The Tribal Digital Village Network, led by Director of Technology for the Southern California Tribal Chairmen’s Association Matthew Rantanen, is being honored by the Corporation for Education Network Initiatives in California (CENIC) as a recipient of the 2016 Innovations in Networking Award for Broadband Applications.
The Southern California Tribal Chairmen’s Association (SCTCA), a multi-service non-profit corporation supporting 19 federally recognized Indian tribes in Southern California, is addressing the lack of Internet access for its tribal communities, taking their wireless broadband network to the next level of support for 17 reservation communities in San Diego County.
Since 2001, it has been a long-term goal of the Tribal Digital Village Network (TDVNet) to bring Internet services to key community buildings by creating more than 350 miles of point-to-point and point-to-multi-point links supporting 86 tribal buildings, including tribal administration buildings, EPA departments, fire stations, law enforcement, utilities departments, libraries, schools, and Head Start programs.
TDVNet currently serves the communities of 14 of the 17 sovereign nations in San Diego County and is a “commercial” network for the purposes of sustainability, not financial gain. Its goal is to provide broadband access for the 3,000 homes and more than 8,900 people on reservation; to the the approximately 2,500 adjacent homes also unserved by commercial broadband companies; and to “anchor institutions” and businesses.
Because of the the SCTCA team’s commitment to and understanding of the importance of bringing Internet to homes, businesses, and key social institutions, TDVNet is creating thriving, self-sufficent communities. With the expansion of TDVNet into tribal community homes, TDVNet and SCTCA will be fulfilling one of the major goals of their missions: to help these tribal communities get ahead in life.
"Matthew Rantanen is deserving of this recognition. His service to Indian Country is not only important but critical. With much of Indian Country still in need of broadband and other telecom infrastructure and support, Rantanen's voice at the local and national policy tables is making a difference. He is our champion and his work with the Southern California Tribal Digital Village, Native Public Media, the National Congress of American Indians and the Federal Communications Commission is a remarkable example of his leadership and dedication to rural broadband access across tribal communities," said Loris Taylor, president and CEO of Native Public Media.

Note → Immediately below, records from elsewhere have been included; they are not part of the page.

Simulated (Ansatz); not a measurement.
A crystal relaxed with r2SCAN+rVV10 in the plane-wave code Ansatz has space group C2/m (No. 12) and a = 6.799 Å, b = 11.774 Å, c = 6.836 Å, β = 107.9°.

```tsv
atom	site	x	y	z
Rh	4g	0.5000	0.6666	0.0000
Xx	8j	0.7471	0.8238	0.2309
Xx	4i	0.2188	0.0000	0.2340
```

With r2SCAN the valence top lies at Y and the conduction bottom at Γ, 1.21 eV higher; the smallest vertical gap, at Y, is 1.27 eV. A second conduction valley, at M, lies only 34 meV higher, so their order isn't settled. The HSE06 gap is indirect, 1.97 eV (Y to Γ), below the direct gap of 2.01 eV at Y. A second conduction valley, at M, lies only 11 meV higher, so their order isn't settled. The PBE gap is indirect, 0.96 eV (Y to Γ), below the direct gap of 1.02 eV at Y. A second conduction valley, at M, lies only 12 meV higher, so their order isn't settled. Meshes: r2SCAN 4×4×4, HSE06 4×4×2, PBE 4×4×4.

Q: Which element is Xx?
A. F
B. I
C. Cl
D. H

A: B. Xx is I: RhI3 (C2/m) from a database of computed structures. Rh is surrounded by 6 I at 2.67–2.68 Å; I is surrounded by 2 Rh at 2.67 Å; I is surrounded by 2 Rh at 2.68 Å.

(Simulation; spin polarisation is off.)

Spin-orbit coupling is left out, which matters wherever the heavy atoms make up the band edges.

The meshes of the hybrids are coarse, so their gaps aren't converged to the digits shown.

As Director of Technology for SCTCA, Matthew assists tribes with technology development, ranging from radio station applications, to tribal administration technologies, to technology policy development. Matthew serves on the Federal Communications Commission (FCC) Native Nations Broadband Task Force and is co-chair of the National Congress of American Indians (NCAI) Technology and Telecommunications Subcommittee and the Technology Task Force at NCAI.
"Matt Rantanen is a knowledgeable and informed representative of the Tribal Digital Village and the Tribal Task Force for the California Broadband Council and California's First Responders Network,” said Judge Cynthia Gomez, who serves as executive secretary on Governor Jerry Brown's Tribal Advisor and Native American Heritage Commission. “He understands and articulates key technology issues in Indian Country and brings creative solutions to create better partnerships between the tribes and the state to improve broadband services on tribal lands. Tribal lands, like many remote areas of the state, need innovative services and programs like the Tribal Digital Village to connect communities to technology."
Matthew also serves as chairman of the board of Native Public Media; he is a board member of Arizona State University’s American Indian Policy Institute (API); he is a member of the Tribal Advisory Council to the State of California for the Broadband Council and the Cal Office of Emergency Services. He has been called a “Cyber-Warrior for Tribal Broadband,” and he is a well-known advocate for net-neutrality and tribal priority for spectrum over tribal lands.
“Under Matthew Rantanen’s leadership, TDVNet has been a national leader among tribally owned and operated broadband service providers and is a model for communities with little or no access to broadband in the U.S. and throughout the world,” said Louis Fox, CENIC president and CEO.
Innovations in Networking Awards are presented each year by CENIC to highlight the exemplary innovations that leverage ultra high-bandwidth networking, particularly where those innovations have the potential to transform the ways in which instruction and research are conducted or where they further the deployment of broadband in underserved areas.